Sugar Production in the English Caribbean

Sugar production was a labor-intensive process that also required good timing, good weather, and good luck. Plantation owners were at once farmers, factory owners, and traders. They commanded large areas of land and an equally large labor force that was made up primarily of enslaved Africans. Because of the need for intense fertilization, sugar planters also had to maintain large herds of livestock to meet the demand. The mills, boiling houses, and distilleries that were required for sugar production were not prohibitively expensive. The cane fields, livestock, and slave labor, however, were the costliest and most valuable parts of a sugar plantation. Sugar production was therefore not an industry to be entered into lightly, but the rewards for a successful plantation owner were substantial.

Brick Kiln Plantation, Nevis, W.I.
Brick Kiln Plantation, Nevis, W.I.
Sugar cane takes between fourteen to eighteen months to ripen, but once it is harvested, it must be processed within a few hours to keep it from fermenting and thus spoiling. Because of the intense nature of sugar processing, planters would often stagger their plantings so that the harvest could be spread out over several months. The moist, tropical climate of the Caribbean allowed the cane to grow best when planted between the wet months of June and November and to be harvested in the drier months between January and May.
Golden Rock Plantation, Nevis, W.I
Golden Rock Plantation, Nevis, W.I

Once the cane had matured, slaves would cut it, bundle it onto pack animals, and transport it to the mills. The cane root left behind would sprout again and mature much more rapidly, allowing a second, and sometimes even a third harvest. These later growths, called ratoon cane, generally only yielded about half as much processed sugar as the first growth - which in the 17thand 18thcenturies could yield around one ton of sugar per acre (20th-century techniques yield nearly five tons per acre).

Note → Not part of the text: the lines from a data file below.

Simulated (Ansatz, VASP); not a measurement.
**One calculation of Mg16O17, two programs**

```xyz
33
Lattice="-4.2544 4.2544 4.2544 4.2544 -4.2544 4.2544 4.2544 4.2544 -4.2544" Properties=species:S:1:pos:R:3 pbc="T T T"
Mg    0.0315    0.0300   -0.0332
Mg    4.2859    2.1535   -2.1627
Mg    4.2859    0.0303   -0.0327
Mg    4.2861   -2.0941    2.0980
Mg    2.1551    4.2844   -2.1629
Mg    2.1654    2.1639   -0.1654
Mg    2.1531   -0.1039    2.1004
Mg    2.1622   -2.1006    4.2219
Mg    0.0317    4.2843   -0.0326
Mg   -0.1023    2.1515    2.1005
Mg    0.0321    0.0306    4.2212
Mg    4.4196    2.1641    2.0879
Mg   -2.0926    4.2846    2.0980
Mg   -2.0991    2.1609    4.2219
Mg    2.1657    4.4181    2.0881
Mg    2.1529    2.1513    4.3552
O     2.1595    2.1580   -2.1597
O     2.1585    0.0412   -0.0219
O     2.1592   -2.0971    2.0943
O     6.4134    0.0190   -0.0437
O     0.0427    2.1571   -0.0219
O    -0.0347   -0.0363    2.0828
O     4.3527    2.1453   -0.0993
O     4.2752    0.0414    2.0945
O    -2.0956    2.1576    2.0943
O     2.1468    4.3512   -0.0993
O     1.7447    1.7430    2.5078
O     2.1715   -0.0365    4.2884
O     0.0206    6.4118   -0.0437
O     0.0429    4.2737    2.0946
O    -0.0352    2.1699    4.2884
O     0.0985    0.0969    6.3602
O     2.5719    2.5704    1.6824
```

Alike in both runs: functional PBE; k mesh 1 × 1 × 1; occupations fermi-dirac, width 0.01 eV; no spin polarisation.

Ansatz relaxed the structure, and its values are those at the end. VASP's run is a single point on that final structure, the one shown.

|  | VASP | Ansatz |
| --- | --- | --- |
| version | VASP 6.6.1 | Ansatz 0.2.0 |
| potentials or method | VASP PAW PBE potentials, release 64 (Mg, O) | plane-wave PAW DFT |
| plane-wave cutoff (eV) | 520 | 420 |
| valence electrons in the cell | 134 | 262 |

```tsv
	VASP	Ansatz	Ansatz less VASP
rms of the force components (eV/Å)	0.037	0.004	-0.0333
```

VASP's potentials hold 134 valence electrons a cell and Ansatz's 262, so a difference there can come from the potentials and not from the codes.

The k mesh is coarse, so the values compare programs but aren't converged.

At the mill, the cane was crushed between iron rollers powered by water, wind or cattle. The cane juice would flow into vats where it would be clarified, skimmed, and then ladled into successively smaller copper pots where the heated juice eventually turned to a thick syrup. The syrup was brought to the point of crystallization, cooled, then packed into hogsheads or clay pots where it crystallized into muscovado, or brown sugar. The substance that dripped out of these containers was molasses, which could be sold as a cheap sweetener, fed to slaves and livestock, or mixed with the skimmings from the first boiling to produce rum (which probably got its name from the Latin saccarhum, meaning sugar).

New River Plantation, Nevis, W.I.
New River Plantation, Nevis, W.I.
Rum was the most profitable by-product of the sugar process and became a major export item in its own right. The Muscovado sugar could be sold for further refining in England, or refined on the plantation. But refined sugar commanded the highest price. Naturally, it took much longer to produce - usually four months, as the sugar had to remain sealed in a clay pot until the molasses had been thoroughly dissolved out of the sugar through moisture in the clay.